So apparently today is St. Patrick’s Day. Where I grew up, St. Patrick’s Day was barely even mentioned – you were supposed to wear green to school to avoid being pinched but that was it. Then I moved to New York City, aka a city with a St. Patty’s Day parade, and St. Patrick’s Day has become One of the Worst Days of the Year – at least it is if you’re trying to get anywhere in midtown Manhattan.
That damn parade can mess up a commute like nobody’s business. Last year I had to walk an extra four blocks (yes I counted) and take an extra twenty minutes I didn’t have to spare to get around the roadblocks and fight through the crowds. I got so annoyed that I found myself inwardly fuming about why we are celebrating a country that has been so historically backwards about marriage equality and birth control. I got myself so worked up I had to go play with kittens to calm down (true story, I used to volunteer at an animal shelter).

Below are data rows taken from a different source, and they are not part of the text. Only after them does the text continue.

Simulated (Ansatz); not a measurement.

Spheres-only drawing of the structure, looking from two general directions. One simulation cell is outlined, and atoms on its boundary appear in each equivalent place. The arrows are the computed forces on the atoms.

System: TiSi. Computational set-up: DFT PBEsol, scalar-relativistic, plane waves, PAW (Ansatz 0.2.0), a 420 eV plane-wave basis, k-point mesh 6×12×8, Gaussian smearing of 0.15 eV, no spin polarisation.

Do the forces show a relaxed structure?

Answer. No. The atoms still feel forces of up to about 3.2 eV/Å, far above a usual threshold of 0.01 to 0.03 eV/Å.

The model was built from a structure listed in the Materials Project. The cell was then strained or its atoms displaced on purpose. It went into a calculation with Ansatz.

In my purely personal opinion, the one redeeming quality of St. Patrick’s Day for those of us living in A City with a Parade who don’t identify with the Irish spirit is soda bread. I never had this as a kid, probably because no one in Dallas suburbs seemed to give a rat’s backside about the holiday, but I’m extremely happy to have discovered it in adulthood.
Soda bread seems to be the cause of many arguments – do you put raisins in there or not, that kind of thing – but it seems that most can and will happily forgive a little “experimentation” if the spirit of soda bread is left alone. I found this recipe for adding cheddar and dill – I made sure I used a good Irish cheddar – and everyone seemed to love it. It may not be completely authentic, but it’s delicious!
Happy St. Patrick’s Day if you celebrate it, and for the rest of us, may we not get pinched, trampled, or too inconvenienced by parades. Enjoy!
Source: The New Cast Iron Skillet Cookbook by Ellen Brown
3 cups all-purpose flour
2 cups whole wheat flour
¾ cup old-fashioned rolled oats
2 tbs granulated sugar
1 tbs baking powder
1 tsp salt
1 tsp baking soda
½ cup (1 stick) unsalted butter, melted and cooled
2 ½ cups buttermilk
1 large egg
¼ cup chopped fresh dill
1 ¼ cups shredded sharp Irish cheddar, divided
Preheat your oven to 350 F and generously grease a 12” cast iron skillet with cooking spray or softened butter.
Combine the all-purpose flour, whole wheat flour, oats, sugar, baking powder, salt, and baking soda in a large mixing bowl. Combine the butter, buttermilk, and egg in another bowl and whisk well.
Add the buttermilk mixture to the flour mixture, and stir with a wooden spoon until combined. The dough will be sticky. Stir in the dill and 1 cup cheese. Transfer the dough to the prepared skillet, smoothing the top but mounding it slightly in the center with lightly floured hands. Cut a large X about 1 inch deep in the center of the dough, then sprinkle the remaining cheese on top of all four quarters.
Bake the bread in the center of the oven for 70 to 75 minutes, or until the crust is browned and a toothpick or cake tester in inserted in the center comes out clean. Cool the bread in the skillet for 10 minutes, then transfer it to a cooling rack. Serve warm or at room temperature.